Over the 2019-2020 academic year, the Avionics team has observed a huge growth in team size - we now have 10 total members, up from 5, working on designing the main flight computer, sensing, apogee detection, onboard recovery system, the battery management system, and the electro-mechanical integration of the electronic hardware spatially inside of the rocket. We have fabricated and tested the main flight computer which has a microcontroller board, a long-range radio module, an altimeter, an accelerometer, and a GPS measurement unit all working together to track in-flight motion.
We have one PCB module with integrated data logging, GPS, altimeter, accelerometer, radio via breakout boards and hope to develop our own breakout sensing boards. We hope to additionally include a camera and some other sensors as payload.
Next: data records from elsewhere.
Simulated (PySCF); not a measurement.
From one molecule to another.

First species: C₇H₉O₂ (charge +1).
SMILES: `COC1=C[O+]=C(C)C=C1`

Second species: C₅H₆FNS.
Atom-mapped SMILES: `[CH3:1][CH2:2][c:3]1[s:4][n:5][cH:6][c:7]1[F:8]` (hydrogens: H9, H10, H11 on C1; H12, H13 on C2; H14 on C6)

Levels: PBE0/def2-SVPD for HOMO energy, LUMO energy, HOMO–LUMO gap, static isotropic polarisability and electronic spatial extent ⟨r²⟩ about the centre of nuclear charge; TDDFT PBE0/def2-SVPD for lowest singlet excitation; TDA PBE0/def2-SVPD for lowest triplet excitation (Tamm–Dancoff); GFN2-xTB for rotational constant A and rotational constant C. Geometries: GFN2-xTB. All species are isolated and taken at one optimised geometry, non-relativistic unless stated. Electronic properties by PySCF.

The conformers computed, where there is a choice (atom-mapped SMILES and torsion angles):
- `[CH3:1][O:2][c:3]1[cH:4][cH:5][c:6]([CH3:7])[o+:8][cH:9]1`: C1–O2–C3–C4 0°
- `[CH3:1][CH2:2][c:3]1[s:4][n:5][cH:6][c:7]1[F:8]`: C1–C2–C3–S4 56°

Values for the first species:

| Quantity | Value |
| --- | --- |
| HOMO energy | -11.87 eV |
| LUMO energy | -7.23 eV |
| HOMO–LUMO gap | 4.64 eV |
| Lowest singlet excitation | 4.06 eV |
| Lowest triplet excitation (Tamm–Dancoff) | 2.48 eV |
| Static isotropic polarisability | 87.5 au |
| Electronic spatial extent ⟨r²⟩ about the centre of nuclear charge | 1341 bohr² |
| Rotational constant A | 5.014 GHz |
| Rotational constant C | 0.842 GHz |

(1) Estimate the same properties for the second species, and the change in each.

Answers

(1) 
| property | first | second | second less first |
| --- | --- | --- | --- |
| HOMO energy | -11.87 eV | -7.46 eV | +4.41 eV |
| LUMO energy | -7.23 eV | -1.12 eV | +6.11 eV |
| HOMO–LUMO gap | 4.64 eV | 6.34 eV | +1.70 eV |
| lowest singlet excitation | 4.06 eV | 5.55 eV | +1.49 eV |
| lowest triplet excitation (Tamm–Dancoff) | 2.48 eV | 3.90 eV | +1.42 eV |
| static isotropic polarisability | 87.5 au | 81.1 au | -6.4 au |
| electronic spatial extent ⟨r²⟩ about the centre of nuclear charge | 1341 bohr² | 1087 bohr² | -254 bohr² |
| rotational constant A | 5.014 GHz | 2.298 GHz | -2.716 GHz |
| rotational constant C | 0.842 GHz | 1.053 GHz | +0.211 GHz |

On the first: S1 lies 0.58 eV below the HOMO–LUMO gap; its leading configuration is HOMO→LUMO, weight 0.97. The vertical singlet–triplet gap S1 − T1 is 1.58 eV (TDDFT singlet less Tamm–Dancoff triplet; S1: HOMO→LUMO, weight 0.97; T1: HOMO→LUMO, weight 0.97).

Our rocket will be powered by a 12V lithium-ion battery pack split into 2 independent groups that are in parallel. We are focusing on providing telemetry, safety faults (temperature, over-voltage, and over-current protection), and passive cell balancing.
Once the rocket reaches apogee (10,000 feet), this PCB will send commands from the radio to the nichrome wire and solenoid valves, which will deploy the main and drogue parachutes, respectively.
Communications PCB is using LoRa radio to create a channel for one-way communication. During flight, information collected from the onboard sensors will be sent from the rocket to ground control.
From its initial launch position on the pad to its final destination after launch, all systems of the avionics subteam must be able to interface with the main computer. The main computer has two primary jobs during the flight of the rocket. Foremost, the computer will interface with the sensing module to take in the information necessary to determine when to interface with the recovery module. Throughout the flight, it will also pass on necessary flight information to the ground station every second (including GPS coordinates, readouts from the sensing board, and all battery & arming information), while also writing to an onboard “blackbox” to validate the flight data.
For the distant future of rocketry, we are pushing for learning basic semiconductor design for application specific integrated circuits (ASICs). We are working towards creating our own standard cell library with low-level very-large-scale integration (VLSI) layouts for representing various logic gates. This would make it possible for future designers to focus on the high-level (logical function) aspect of digital design. In the industry, standard cell methodology has helped designers scale ASICs from comparatively simple single-function ICs (of several thousand gates), to complex multi-million gate system-on-a-chip (SoC) devices.